The so-called ‘English problem’ is not only one of culture and identity, but also – profoundly – one of democracy.  

And we need to ask ourselves what kind of England do we want now and in the future, either within the United Kingdom or as an independent state, a reborn Kingdom of England? 

Will it be a smaller, diminished version of what we have now? Will imperial delusions and exceptionalism continue to shape its sense of itself? Will it be inward-looking, resentful of lost glories, held back by social and economic injustice, and run for the benefit of a narrow elite? 

Or could it become a genuine democracy, confident, outward-looking, inclusive and recognise our future necessarily involves being part of Europe? 

These questions have taken on an even greater urgency as xenophobic nationalism continues its rise across Europe, from the success of the Sweden Democrats and True Finns to the growth of the far-right in France, Italy and Hungary.  

At the same time, propelled by the outcome of the Brexit Referendum and the 2019 General Election, in the UK the populist-right strengthens its grip on an increasingly extreme and out-of-touch Conservative Party. 

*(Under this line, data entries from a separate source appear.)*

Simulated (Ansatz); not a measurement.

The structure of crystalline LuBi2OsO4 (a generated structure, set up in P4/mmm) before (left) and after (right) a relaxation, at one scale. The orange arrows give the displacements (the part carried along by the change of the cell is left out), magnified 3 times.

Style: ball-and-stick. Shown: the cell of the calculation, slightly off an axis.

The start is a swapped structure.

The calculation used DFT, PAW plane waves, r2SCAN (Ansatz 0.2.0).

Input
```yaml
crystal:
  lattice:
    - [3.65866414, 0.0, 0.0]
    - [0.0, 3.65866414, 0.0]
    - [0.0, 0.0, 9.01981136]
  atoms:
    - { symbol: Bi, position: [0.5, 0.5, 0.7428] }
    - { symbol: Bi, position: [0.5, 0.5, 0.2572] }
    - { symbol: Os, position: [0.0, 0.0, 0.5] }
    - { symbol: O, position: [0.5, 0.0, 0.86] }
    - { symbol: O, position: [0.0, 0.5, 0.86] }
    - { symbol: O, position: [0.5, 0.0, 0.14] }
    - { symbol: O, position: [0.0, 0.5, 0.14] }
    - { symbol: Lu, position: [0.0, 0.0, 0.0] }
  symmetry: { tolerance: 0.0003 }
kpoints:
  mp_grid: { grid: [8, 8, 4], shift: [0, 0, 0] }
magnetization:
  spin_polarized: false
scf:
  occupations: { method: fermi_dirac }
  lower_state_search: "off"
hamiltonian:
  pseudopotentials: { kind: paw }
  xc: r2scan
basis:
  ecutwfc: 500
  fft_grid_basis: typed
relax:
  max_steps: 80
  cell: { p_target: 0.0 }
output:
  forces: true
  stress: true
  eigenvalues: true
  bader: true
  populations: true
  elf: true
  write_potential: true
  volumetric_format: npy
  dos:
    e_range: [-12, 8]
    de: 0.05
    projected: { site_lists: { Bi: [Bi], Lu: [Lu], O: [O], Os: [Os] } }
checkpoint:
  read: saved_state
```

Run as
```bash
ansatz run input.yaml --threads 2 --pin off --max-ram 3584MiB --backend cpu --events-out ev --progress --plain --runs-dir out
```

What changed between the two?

If a progressive alternative to this national populist agenda is to be successful, it needs to do more than offer bolder, more ambitious policies, vital though those are: it needs to unify, rather than divide; to offer hope, rather than despair.  And one of the most effective ways of doing that is by telling more compelling stories of who we are and who we can be.

And so my answer to the question of how do we get out of the current democratic crisis is not only about constitutional answers. It’s not just about a proportional voting system, an elected House of Lords, an end to political patronage, the drafting of a written constitution. It’s also about telling more compelling stories about who we English are so that we might – finally – be more comfortable in our own skin, less intent on subduing our neighbours, whether they be within the UK or across the Empire.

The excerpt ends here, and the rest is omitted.